UNITED STATES

SECURITIES AND EXCHANGE COMMISSION

Washington, D.C. 20549

 

 

FORM 8-K

CURRENT REPORT

Pursuant to Section 13 or 15(d) of the Securities Exchange Act of 1934

 

Date of Report (Date of Earliest Event Reported):           October 31, 2016

AMETEK, Inc.

(Exact name of registrant as specified in its charter)

 

   Delaware    1-12981    14-1682544  
  

(State or other jurisdiction of

incorporation)

  

(Commission

File Number)

  

(I.R.S. Employer

Identification No.)

 

 

1100 Cassatt Road

Berwyn, Pennsylvania

     19312-1177
(Address of principal executive offices)      (Zip Code)

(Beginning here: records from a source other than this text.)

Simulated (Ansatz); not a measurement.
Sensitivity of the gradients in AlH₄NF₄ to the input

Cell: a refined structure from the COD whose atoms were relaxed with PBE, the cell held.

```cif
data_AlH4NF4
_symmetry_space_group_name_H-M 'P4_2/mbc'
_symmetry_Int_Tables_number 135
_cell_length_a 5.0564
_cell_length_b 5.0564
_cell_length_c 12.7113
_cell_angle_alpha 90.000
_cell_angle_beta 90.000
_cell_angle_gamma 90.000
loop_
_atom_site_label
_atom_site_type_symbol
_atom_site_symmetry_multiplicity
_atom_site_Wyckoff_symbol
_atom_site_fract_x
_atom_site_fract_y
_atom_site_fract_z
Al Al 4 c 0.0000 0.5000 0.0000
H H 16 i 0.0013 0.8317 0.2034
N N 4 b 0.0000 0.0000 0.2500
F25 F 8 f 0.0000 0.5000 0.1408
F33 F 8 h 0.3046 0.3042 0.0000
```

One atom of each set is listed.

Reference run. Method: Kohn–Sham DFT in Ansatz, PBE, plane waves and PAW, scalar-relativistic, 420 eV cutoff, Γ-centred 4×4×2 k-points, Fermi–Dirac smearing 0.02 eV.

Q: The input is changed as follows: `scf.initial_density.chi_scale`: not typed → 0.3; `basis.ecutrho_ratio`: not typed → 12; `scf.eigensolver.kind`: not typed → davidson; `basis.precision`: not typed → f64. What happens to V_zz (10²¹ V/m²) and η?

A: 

Registrant’s telephone number, including area code: (610)   647-2121

Not Applicable

(Former name or former address, if changed since last report.)

 

Check the appropriate box below if the Form 8-K filing is intended to simultaneously satisfy the filing obligation of the registrant under any of the following provisions:

[  ] Written communications pursuant to Rule 425 under the Securities Act (17 CFR 230.425)

[  ] Soliciting material pursuant to Rule 14a-12 under the Exchange Act (17 CFR 240.14a-12)

[  ] Pre-commencement communications pursuant to Rule 14d-2(b) under the Exchange Act (17 CFR 240.14d-2(b))

[  ] Pre-commencement communications pursuant to Rule 13e-4(c) under the Exchange Act (17 CFR 240.13e-4(c))

 

 

 


Item 2.03 Creation of a Direct Financial Obligation or an Obligation under an Off-Balance Sheet Arrangement of a Registrant.

On October 31, 2016, AMETEK, Inc. (the “Company”) entered into a Note Purchase Agreement pursuant to which the Company will issue and sell, in a private placement, €500,000,000 and £225,000,000 aggregate principal amount of the Company’s Senior Notes in four series. The Senior Notes will be issued on two funding dates. The first funding occurred on October 31, 2016 for €500,000,000, consisting of €300,000,000 in aggregate principal amount of 1.34% Senior Notes due October 2026 and €200,000,000 in aggregate principal amount of 1.53% Senior Notes due October 2028. The second funding date will be November 23, 2016 for £150,000,000 in aggregate principal amount of 2.59% Senior Notes due November 2028 and £75,000,000 in aggregate principal amount of 2.70% Senior Notes due November 2031. The proceeds from the Senior Notes will be used to refinance existing indebtedness and for general corporate purposes.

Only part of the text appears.